On Fri, Sep 09, 2022 at 06:24:35AM -0700, Christoph Hellwig wrote:
On Wed, Sep 07, 2022 at 01:12:52PM -0300, Jason Gunthorpe wrote:
The PCI offset is some embedded thing - I've never seen it in a server platform.
That's not actually true, e.g. some power system definitively had it, althiugh I don't know if the current ones do.
I thought those were all power embedded systems.
There is a reason why we have these proper APIs and no one has any business bypassing them.
Yes, we should try to support these things, but you said this patch didn't work and wasn't tested - that is not true at all.
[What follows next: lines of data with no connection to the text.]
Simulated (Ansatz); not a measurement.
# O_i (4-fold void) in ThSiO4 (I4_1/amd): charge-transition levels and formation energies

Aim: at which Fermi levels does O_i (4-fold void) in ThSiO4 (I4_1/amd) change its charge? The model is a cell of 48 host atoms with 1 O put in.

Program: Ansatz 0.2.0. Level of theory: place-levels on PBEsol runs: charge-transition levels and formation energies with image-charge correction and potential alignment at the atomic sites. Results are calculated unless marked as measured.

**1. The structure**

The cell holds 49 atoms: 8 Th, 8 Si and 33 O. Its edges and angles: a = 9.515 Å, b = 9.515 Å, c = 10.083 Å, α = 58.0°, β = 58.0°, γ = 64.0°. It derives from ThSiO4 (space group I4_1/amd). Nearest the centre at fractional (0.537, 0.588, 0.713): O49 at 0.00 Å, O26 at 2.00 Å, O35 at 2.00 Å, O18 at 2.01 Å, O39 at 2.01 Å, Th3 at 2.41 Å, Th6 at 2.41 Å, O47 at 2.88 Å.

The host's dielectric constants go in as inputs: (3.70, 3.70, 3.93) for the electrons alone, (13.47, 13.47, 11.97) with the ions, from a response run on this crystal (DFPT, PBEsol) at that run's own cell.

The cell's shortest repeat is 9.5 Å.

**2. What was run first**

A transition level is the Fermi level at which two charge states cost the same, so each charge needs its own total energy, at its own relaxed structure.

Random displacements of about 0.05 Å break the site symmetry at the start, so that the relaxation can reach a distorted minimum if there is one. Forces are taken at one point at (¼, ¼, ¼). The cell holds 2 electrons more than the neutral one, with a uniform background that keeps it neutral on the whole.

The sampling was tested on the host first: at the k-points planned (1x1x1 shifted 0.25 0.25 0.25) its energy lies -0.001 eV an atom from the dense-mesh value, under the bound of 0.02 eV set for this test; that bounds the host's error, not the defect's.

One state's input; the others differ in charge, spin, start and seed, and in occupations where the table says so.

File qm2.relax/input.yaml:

And it isn't like we have APIs just sitting here to solve this specific problem. So lets make something.
So, would you be OK with this series if I try to make a dma_map_p2p() that resolves the offset issue?
Well, if it also solves the other issue of invalid scatterlists leaking outside of drm we can think about it.
The scatterlist stuff has already leaked outside of DRM anyhow.
Again, I think it is very problematic to let DRM get away with things and then insist all the poor non-DRM people be responsible to clean up their mess.
I'm skeptical I can fix AMD GPU, but I can try to create a DMABUF op that returns something that is not a scatterlist and teach RDMA to use it. So at least the VFIO/RDMA part can avoid the scatter list abuse. I expected to need non-scatterlist for iommufd anyhow.
Coupled with a series to add some dma_map_resource_pci() that handles the PCI_P2PDMA_MAP_BUS_ADDR and the PCI offset, would it be an agreeable direction?
Take a look at iommu_dma_map_sg and pci_p2pdma_map_segment to see how this is handled.
So there is a bug in all these DMABUF implementations, they do ignore the PCI_P2PDMA_MAP_BUS_ADDR "distance type".
This isn't a real-world problem for VFIO because VFIO is largely incompatible with the non-ACS configuration that would trigger PCI_P2PDMA_MAP_BUS_ADDR, and explains why we never saw any problem. All our systems have ACS turned on so we can use VFIO.
I'm unclear how Habana or AMD have avoided a problem here..
This is much more serious than the pci offset in my mind.
Thanks, Jason